But, like Sheehan, Rein emphasized the importance of properly understanding the content of the story, specifically during in-class discussions. “If that story isn’t taught well,” Rein said, “or if the discussion does not go in the most rich direction, then we could be in trouble because a simplistic reading of that story looks like it is merely a teenage boy trying to figure out how to exploit girls in his class. The burden is on the teacher and the students together working to find what is the meaning, and what is the truth of the story.”

Sheehan’s response to the effect of Díaz’s allegations on her students’ understanding of his work echoed Rein’s emphasis on class discussions. “We really just, in that class, started talking, having this discussion of ‘how can you separate the author from the work; when is it difficult to do that; should we be doing that?’” Sheehan said.

Even though Díaz’s work has been taken out of the Winter English 2A curriculum, it has not left Urban’s English classes altogether, and is still being taught in the Modern American Literature class. His book, The Brief Wondrous Life of Oscar Wao, is, as Rein said, “one of the most popular novels we’ve ever taught with students.”

Ratna Kamath, who taught Modern American Literature last spring, said that “his style has so much to offer in terms of a different way to approach the material, but then also different content than what we are hitting. Keeping it in the curriculum is a means of broadening our horizons around both history and the way one can write.”

But as the allegations were coming out in May, Kamath said, “my Modern American Literature class] did a whole thing where we read both his New Yorker article, in which he talks about the cycle of trauma and abuse and what he suffered as a child, and we looked at Twitter allegations and news stories about what he has done possibly to other people.”

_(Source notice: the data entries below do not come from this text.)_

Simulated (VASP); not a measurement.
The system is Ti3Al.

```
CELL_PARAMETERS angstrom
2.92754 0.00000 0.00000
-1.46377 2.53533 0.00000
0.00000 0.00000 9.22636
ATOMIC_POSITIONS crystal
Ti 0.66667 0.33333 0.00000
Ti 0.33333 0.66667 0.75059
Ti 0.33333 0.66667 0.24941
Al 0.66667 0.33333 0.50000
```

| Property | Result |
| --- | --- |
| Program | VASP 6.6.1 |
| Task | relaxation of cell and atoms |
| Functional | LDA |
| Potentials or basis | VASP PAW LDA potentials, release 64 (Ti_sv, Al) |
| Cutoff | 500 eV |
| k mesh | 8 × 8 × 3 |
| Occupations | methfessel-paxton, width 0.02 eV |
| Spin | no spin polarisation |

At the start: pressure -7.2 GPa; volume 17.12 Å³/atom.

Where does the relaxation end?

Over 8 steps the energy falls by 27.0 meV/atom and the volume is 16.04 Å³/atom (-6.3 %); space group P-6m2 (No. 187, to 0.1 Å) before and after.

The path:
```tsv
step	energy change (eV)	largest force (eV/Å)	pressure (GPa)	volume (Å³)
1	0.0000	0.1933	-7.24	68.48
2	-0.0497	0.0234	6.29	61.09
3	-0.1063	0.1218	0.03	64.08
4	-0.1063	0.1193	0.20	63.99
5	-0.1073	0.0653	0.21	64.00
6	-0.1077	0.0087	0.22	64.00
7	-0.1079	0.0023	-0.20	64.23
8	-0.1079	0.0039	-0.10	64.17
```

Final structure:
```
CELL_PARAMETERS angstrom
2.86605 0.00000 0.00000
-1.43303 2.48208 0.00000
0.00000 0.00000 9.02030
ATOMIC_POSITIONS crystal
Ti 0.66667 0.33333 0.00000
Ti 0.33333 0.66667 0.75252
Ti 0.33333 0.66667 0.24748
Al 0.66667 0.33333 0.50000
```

Regarding the importance of these in-class discussions, Kamath said “we’re constantly thinking about how to make things better and increase representation but I think it’s important to keep having these conversations and empower students to speak up about their feelings around this and to inform people of the context of our authors so that they can be greater critical thinkers going forward.”

While, as Rein said, “[The English Department] swaps texts all the time,” the removal of Díaz’s stories is a testimony to how author’s actions in real life can have a profound impact on the way students analyze their work. But, due to the stories’ thought-provoking themes and style, “they might come back next year. You know our curriculum is always changing,” said Rein.